Optimal Binning for Numerical Variables using ChiMerge
optimal_binning_numerical_cm.Rd
Implements optimal binning for numerical variables using the ChiMerge algorithm (Kerber, 1992) and Chi2 algorithm (Liu & Setiono, 1995), calculating Weight of Evidence (WoE) and Information Value (IV) for resulting bins.
Usage
optimal_binning_numerical_cm(
target,
feature,
min_bins = 3L,
max_bins = 5L,
bin_cutoff = 0.05,
max_n_prebins = 20L,
convergence_threshold = 1e-06,
max_iterations = 1000L,
init_method = "equal_frequency",
chi_merge_threshold = 0.05,
use_chi2_algorithm = FALSE
)
Arguments
- target
Integer vector of binary target values (0 or 1)
- feature
Numeric vector of feature values to bin
- min_bins
Minimum number of bins (default: 3)
- max_bins
Maximum number of bins (default: 5)
- bin_cutoff
Minimum frequency for a bin (default: 0.05)
- max_n_prebins
Maximum number of initial bins before merging (default: 20)
- convergence_threshold
Threshold for convergence in IV difference (default: 1e-6)
- max_iterations
Maximum number of iterations (default: 1000)
- init_method
Method for initial binning: "equal_width" or "equal_frequency" (default: "equal_frequency")
- chi_merge_threshold
Significance level for chi-square test (default: 0.05)
- use_chi2_algorithm
Whether to use the enhanced Chi2 algorithm (default: FALSE)
Value
A list containing:
id: Vector of numeric IDs for each bin
bin: Vector of bin names (intervals)
woe: Vector of Weight of Evidence values for each bin
iv: Vector of Information Value for each bin
count: Vector of total counts for each bin
count_pos: Vector of positive class counts for each bin
count_neg: Vector of negative class counts for each bin
cutpoints: Vector of bin boundaries for prediction
converged: Boolean indicating whether the algorithm converged
iterations: Number of iterations run
total_iv: Total Information Value of the feature
monotonic: Boolean indicating if the bins have monotonic WoE
algorithm: Which algorithm was used (ChiMerge or Chi2)

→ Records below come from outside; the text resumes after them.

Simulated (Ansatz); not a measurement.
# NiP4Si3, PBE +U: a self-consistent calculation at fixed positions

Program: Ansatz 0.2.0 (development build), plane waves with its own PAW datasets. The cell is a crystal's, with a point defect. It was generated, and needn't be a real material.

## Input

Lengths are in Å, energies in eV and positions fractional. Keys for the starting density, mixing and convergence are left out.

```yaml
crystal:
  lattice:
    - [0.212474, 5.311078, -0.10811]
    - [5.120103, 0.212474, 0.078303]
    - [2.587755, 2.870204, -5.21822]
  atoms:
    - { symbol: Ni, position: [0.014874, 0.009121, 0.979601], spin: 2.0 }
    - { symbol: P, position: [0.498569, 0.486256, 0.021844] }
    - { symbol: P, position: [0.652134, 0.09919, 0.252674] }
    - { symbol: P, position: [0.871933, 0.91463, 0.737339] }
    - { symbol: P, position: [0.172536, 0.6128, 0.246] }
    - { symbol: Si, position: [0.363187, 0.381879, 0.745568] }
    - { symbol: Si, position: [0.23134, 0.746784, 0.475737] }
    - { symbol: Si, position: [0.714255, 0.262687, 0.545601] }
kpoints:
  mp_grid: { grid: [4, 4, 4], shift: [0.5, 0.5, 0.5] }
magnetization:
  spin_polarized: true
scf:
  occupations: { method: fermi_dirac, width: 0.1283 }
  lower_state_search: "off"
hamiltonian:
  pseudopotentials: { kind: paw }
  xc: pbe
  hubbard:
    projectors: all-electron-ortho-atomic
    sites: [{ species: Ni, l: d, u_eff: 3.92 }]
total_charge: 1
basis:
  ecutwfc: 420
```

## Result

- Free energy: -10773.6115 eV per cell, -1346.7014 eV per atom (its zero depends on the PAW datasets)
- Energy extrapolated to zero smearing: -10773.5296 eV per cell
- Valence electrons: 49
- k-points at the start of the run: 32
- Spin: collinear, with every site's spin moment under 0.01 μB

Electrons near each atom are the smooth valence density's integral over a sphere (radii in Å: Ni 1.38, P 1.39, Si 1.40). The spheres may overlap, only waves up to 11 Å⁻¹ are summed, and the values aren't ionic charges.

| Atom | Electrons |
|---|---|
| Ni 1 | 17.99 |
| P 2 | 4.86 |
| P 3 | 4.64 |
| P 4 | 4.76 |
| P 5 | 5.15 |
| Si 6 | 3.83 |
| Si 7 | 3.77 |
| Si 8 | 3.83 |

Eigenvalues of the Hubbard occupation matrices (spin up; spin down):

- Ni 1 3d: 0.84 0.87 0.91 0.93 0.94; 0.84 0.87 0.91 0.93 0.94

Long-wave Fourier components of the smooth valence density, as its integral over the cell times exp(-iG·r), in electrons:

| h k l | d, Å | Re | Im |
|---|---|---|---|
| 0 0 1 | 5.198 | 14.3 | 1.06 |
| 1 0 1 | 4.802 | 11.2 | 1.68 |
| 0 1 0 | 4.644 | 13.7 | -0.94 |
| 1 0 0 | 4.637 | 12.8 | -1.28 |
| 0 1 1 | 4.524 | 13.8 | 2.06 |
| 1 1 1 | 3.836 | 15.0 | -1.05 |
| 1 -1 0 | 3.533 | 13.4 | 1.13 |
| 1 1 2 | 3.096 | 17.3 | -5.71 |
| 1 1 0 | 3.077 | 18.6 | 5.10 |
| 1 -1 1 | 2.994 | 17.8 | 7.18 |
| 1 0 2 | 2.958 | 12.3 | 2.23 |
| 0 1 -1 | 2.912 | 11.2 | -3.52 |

requested_min_bins: Minimum bins requested in the function call
requested_max_bins: Maximum bins requested in the function call
Details
The ChiMerge algorithm (Kerber, 1992) uses chi-square statistics to determine when to merge adjacent bins. The chi-square statistic is calculated as:
$$\chi^2 = \sum_{i=1}^{2}\sum_{j=1}^{2} \frac{(O_{ij} - E_{ij})^2}{E_{ij}}$$
where \(O_{ij}\) is the observed frequency and \(E_{ij}\) is the expected frequency for bin i and class j.
The Chi2 algorithm (Liu & Setiono, 1995) extends ChiMerge with automated threshold determination and feature selection capabilities.
Weight of Evidence (WoE) is calculated as:
$$WoE = \ln(\frac{P(X|Y=1)}{P(X|Y=0)})$$
Information Value (IV) for each bin is calculated as:
$$IV = (P(X|Y=1) - P(X|Y=0)) * WoE$$
The algorithm works by:
Creating initial bins based on the specified method (equal frequency or equal width)
Enforcing the maximum bin count constraint if needed
Iteratively merging adjacent bins with the lowest chi-square statistic
Merging bins with frequency below bin_cutoff
Enforcing monotonicity of WoE across bins
Final enforcement of bin count constraints
Calculating WoE and IV for the final bins
The chi_merge_threshold parameter controls the statistical significance level for merging. A value of 0.05 corresponds to a 95% confidence level.
References:
Kerber, R. (1992). ChiMerge: Discretization of Numeric Attributes. In Proceedings of the Tenth National Conference on Artificial Intelligence, AAAI'92, pages 123-128.
Liu, H. & Setiono, R. (1995). Chi2: Feature Selection and Discretization of Numeric Attributes. In Proceedings of the 7th IEEE International Conference on Tools with Artificial Intelligence, pages 388-391.
Zeng, G. (2014). A necessary condition for a good binning algorithm in credit scoring. Applied Mathematical Sciences, 8(65), 3229-3242.
Examples
if (FALSE) { # \dontrun{
# Example data
set.seed(123)
n <- 1000
feature <- rnorm(n)
# Target with some relationship to feature
target <- rbinom(n, 1, plogis(0.5 * feature))
# Run optimal binning with ChiMerge
result <- optimal_binning_numerical_cm(target, feature, min_bins = 3, max_bins = 6)
# Use Chi2 algorithm instead
result_chi2 <- optimal_binning_numerical_cm(target, feature, min_bins = 3,
max_bins = 6, use_chi2_algorithm = TRUE)
# View results
print(result)
} # }